MARQUIS PHILIPS, Juan Gil, and Lagrange and Silver Oak!!
August 04, 2005
I know many of you are waiting to hear about our
trip to northwest Italy, and I am eager to share our adventures and some new
wine discoveries. However, for the moment there are a couple of wines
coming down the pipe that require your immediate attention......and they are not
from Italy.
I started selling the once limited and difficult to
obtain Marquis Philips wines from southeastern Australia with the 2000
vintage. This was the very first release when no one had ever heard
of MP and before the rave reviews and high
ratings caused a consumer buying frenzy as witnessed when the
more prolific production of the 2001 Shiraz came to market. The
2002 Shiraz was equally acclaimed as both wines received 93 points from
Robert Parker. At that time Robert Parker was quoted as saying,
"This must be the most exciting
development that has occurred in the Southern Hemisphere over the last several
years. Marquis Philips is a partnership between highly talented winemakers Sarah
and Sparky Marquis and their American importer, Dan Philips (of The Grateful
Palate). I favorably reviewed the stunning debut values of the Marquis Philips
range in the 2000 vintage. Remarkably, the 2001s are even more amazing, and
probably for the price, the greatest red wine values in existence ...
anywhere!"
Of course, with all of this hub bub, the pricing had begun to
edge upwards. And by the time the widely available 2003 Marquis
Philips Shiraz had hit the floor, instead of the $14.95 a bottle pricing,
consumers were paying an unwavering $18+ a bottle. The 2003 drought year
proved problematic and brought the wine "back to earth" with an 89 point score
from Parker....not an earth shattering disaster as the wine still sold very
strongly. Now comes the 2004 vintage, and for the first time this
wine has been offerred to me on a presale basis. Make the committment, but
don't taste the wine first (reminds me of the pop tune "Suspicion" by Terry
Stafford #3 - Top 40 in 1964).....then reap the rewards!

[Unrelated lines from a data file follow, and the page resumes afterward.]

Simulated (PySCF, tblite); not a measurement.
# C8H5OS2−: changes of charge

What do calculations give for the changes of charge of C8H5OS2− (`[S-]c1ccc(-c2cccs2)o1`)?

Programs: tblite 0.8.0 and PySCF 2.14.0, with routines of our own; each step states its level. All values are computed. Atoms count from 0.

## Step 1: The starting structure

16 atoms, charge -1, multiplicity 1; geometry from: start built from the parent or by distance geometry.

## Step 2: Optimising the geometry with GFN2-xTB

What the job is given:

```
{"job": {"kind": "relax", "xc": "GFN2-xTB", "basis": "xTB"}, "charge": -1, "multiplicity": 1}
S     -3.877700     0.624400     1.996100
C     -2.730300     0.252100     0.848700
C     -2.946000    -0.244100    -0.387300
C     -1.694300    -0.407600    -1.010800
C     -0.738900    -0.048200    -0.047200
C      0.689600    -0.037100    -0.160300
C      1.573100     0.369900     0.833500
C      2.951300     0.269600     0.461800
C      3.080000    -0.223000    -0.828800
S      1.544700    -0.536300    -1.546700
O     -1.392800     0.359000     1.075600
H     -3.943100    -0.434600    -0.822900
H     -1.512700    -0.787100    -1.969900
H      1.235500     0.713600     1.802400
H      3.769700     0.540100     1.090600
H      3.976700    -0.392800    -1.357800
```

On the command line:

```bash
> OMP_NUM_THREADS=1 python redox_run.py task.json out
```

So what has made the MP so appealing? Well, in the past,
the wines have shown gobs of blackberry goo and a soft
sexy clouds of vanillin oak. Sound lusty
enough? Importer and partner Dan Philips states the "2004 Marquis Philips Shiraz
maybe the very best ever, almost up to the reserve level." ....not
untypical marketing oratory. My thoughts are let's just see!!! So
today, a week before the wine is ready for distributionI, I was able to
convince the "Distributor God" to release and delivery my
first load .....just so I could pull out a bottle to try before I finish
this email or forget the whole thing and just return to
sender.
Real time: 11:32 am - 8/04 - Delivery just
made and a bottle of the 2004 Marquis Philips
Shiraz is unscrewed to sample: Saturated dark purple
color, warm alcoholic nose holds ripe blackberry
fruit to lurking status. Mouthfilling, soft, but warm again.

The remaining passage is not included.